Walking the World

Updated September 2025

I’ve always thought it would be a fun ‘side quest’ in life to walk every street, trail, and park on the planet. So for the past decade I’ve made it my mission to do that. I want to see everything. Sure, maybe walking 100 million miles is impossible in a human lifetime, but why not try? Worst case, I have a lifetime of adventures exploring every corner of the world.

Since starting this mission in 2015, I’ve GPS-tracked 50,000 miles of walking in over 200 cities and dozens of countries, averaging 10-20 miles per day, which keeps me so healthy I’m functionally immortal (I’ll write another post on this). This project will permanently be a work-in-progress.

Interactive map

This is everywhere that I have walked in NYC since 2015. Notes: in order for this to run smoothly I had to downsample the data, which makes the lines get wonky if you zoom in too far. There’s also still some data from 2015-2019 I need to upload, as well as very recent data.

Logging the data

Rather than opening a tracking app every time I go for a walk, I have my phone configured to track me 24/7 in the background. This means I capture everything, every second of every day. I’m confident I’m the first person ever to track their life like this at this level.

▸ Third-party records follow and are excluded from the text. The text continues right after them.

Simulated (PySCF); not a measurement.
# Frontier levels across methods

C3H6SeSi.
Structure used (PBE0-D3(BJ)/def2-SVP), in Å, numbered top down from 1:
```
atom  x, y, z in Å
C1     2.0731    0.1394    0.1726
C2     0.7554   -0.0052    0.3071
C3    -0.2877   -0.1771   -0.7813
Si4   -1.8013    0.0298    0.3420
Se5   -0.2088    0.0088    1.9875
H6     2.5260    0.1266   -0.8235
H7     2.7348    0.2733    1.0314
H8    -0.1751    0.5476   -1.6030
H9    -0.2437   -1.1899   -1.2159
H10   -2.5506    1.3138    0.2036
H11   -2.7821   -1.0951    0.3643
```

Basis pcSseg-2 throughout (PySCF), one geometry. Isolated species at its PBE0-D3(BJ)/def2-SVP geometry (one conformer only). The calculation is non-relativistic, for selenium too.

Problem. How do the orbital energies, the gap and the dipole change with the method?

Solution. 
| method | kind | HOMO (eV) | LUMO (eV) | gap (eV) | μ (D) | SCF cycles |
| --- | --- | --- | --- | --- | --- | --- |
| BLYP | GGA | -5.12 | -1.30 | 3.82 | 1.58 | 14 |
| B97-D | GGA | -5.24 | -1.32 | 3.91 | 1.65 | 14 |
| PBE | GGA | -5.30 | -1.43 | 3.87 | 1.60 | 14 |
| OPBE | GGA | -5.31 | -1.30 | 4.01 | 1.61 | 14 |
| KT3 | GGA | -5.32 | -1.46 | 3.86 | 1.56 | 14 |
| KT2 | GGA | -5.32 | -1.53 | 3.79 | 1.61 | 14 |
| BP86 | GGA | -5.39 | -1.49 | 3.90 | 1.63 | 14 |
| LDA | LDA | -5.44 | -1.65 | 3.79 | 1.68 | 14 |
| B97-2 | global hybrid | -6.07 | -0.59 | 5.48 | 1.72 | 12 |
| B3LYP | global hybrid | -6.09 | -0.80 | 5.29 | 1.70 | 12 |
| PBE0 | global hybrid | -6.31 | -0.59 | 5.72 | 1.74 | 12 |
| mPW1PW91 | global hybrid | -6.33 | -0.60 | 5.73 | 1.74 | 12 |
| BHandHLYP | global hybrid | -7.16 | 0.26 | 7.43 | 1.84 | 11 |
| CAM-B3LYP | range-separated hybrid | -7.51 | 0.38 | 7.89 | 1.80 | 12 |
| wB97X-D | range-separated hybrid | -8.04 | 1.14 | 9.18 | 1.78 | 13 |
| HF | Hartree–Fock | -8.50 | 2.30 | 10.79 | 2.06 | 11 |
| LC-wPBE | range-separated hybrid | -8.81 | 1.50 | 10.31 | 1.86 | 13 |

I often get asked how to do this. No all-in-one app exists for this, so it’s extremely difficult. If you’re committed, below is the system I use, however if you’d like to stay sane I highly recommend just using a fitness tracker like Strava synced to a tool like Citystrides or Wandrer.

  • Install Arc (and maybe Arc Mini and Arc Recorder for backup) on your iPhone. These apps have a ML model that classifies the data. Occasionally you’ll have to manually classify data the model can’t sort out.
  • Export the JSON data and use a Python script to parse it and strip out everything except walking. You can visualize the data on this website.
  • Finally, write Python scripts to consolidate everything, convert the data to GeoJSON, downsample it to reduce file size, and upload it to Mapbox via their API as a dataset. Then convert the data to a tileset and visualize it on a custom map!

It’s neat to see how GPS inaccuracies emphasize the streets I walk most often. Neighborhoods like the Financial District are a dense cluster of lines due to the tall buildings and narrow streets making it near impossible for a phone to get line of sight with the satellites.

At the same time, GPS can be so accurate that it will track my movement within large buildings, such as IKEA or museums. For example, the data shows that whenever I visit the Met, I tend to enter via the members entrance, loop through the Temple of Dendur and make a beeline for the sculpture gallery.

Fun fact: this is an example of a four-dimensional map.

I frequently get asked how different this map would look if I didn’t have my mission to walk every street. The answer is very different; humans naturally tend towards taking familiar routes, so a ‘normal’ map would just be straight lines between your most frequent destinations. That is why I’m the first person ever to do this: some people track their walking like this, and some people walk every street, however, I’m the first person ever to do both!

New York City is my favorite city in the world and thus has the most data – since July 2015 I’ve walked about 20,000 miles here. I’m on track to finish every street in Manhattan very soon.

Feel free to pan over to other cities on the map. For example, San Francisco, where I’ve walked around 7,000 miles (75% completion), or Mexico City, where I’ve walked about 2,500 miles (5% completion). Oaxaca and Los Angeles also look decent.

I have more more writing to add to this post soon!